Xilinx / Vitis-AI

Vitis AI is Xilinx’s development stack for AI inference on Xilinx hardware platforms, including both edge devices and Alveo cards.
https://www.xilinx.com/ai
Apache License 2.0
1.48k stars 628 forks source link

ERROR at pytorch quantize calibration step #449

Closed HSqure closed 2 years ago

HSqure commented 3 years ago

Hello developer! I use ultralystic's yolov3 demo (PyTorch v1.4 version) to train the model and successfully running the evaluation program at the latest Vitis-AI GPU docker: Screenshot from 2021-06-15 17-20-26

But when I try to quantize the model, it shows the message:

[NNDCT_NOTE]: Quantization calibration process start up...

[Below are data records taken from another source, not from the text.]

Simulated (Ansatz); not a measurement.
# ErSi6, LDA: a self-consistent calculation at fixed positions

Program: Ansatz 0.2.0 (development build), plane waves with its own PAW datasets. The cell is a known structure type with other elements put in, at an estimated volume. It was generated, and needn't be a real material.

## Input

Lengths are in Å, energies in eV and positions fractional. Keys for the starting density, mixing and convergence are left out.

[NNDCT_NOTE]: =>Quant Module is in 'cuda'.

[NNDCT_NOTE]: =>Parsing Model...
aten_op 'meshgrid' parse failed(unsupported)

And then I found out where the issue just comes from:

Screenshot from 2021-06-15 17-27-18-

    @staticmethod
    def _make_grid(nx=20, ny=20):
        yv, xv = torch.meshgrid([torch.arange(ny), torch.arange(nx)])
        return torch.stack((xv, yv), 2).view((1, 1, ny, nx, 2)).float()

I exchange it with individual torch tensor operation functions:

    @staticmethod
    def _make_grid(nx=20, ny=20):

        y=torch.arange(ny)
        x=torch.arange(nx)
        yv=[]
        xv=[]

        for cnt, item in enumerate(y):
            if cnt==0:
                yv=torch.full((1,nx),item)
                xv=x.view(1,nx)
            else:
                yv=torch.cat((yv, torch.full((1,nx),item)), 0)
                xv=torch.cat((xv, x.view(1,nx)), 0)

        return torch.stack((xv, yv.long()), 2).view((1, 1, ny, nx, 2)).float()

But it shows the new error message: Screenshot from 2021-06-15 17-08-03

I can't even find where this guy ImplicitTensorToNum comes from in my project! Anyway, I have no idea how to fix this problem. Looking for some help, thanks!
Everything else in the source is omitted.